Rainy's Blog

The Spring Worm Hatch
by Paul Mason

09-May-2018

With spring in full swing we are seeing warm temperatures and buds popping out on the river birches and willows. Soon the rivers will be swollen with the melting snow found high in the mountains. We are all familiar with the high and off color of runoff especially here in the West. Quick side note, please be careful out there. This is not the time to go for a swim. With that said, runoff erodes stream banks, entrained sediment, and transports a host of aquatic invertebrates.

 

Here is a stomach sample of a trout that was feasting on worms during spring flows.


Fish are accustomed to these situations and will continue to eat during the high and off colored water conditions. So what flies do you use? One on my favorites that has been tried and true is the San Juan Worm and its variations. These worms are being suspending into the water column after being washed away from eroding soils and sediment.

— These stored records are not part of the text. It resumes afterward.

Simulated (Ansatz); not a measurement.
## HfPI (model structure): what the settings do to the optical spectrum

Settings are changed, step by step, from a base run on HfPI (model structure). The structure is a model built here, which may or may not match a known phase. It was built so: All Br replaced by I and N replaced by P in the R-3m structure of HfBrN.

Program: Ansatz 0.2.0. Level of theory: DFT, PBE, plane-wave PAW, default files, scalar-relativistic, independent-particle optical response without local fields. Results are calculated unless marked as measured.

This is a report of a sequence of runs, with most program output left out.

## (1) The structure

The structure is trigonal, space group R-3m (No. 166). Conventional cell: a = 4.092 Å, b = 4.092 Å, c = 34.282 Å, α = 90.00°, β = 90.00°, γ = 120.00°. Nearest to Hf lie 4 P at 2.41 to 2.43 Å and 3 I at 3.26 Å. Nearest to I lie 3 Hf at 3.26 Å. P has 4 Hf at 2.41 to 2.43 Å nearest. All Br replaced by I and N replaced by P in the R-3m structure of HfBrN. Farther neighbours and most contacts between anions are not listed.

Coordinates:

Rainy's sells your garden variety of worm patterns plus several unique signature versions as well.

 

Worms are an easy meaty morsels for any fish especially since they cannot swim and all over in the water. I think of them as strips of bacon floating down the river and how can anyone resist a strip of bacon? Spring is a great time to fish a worm pattern and match the hatch that is occurring with the high water.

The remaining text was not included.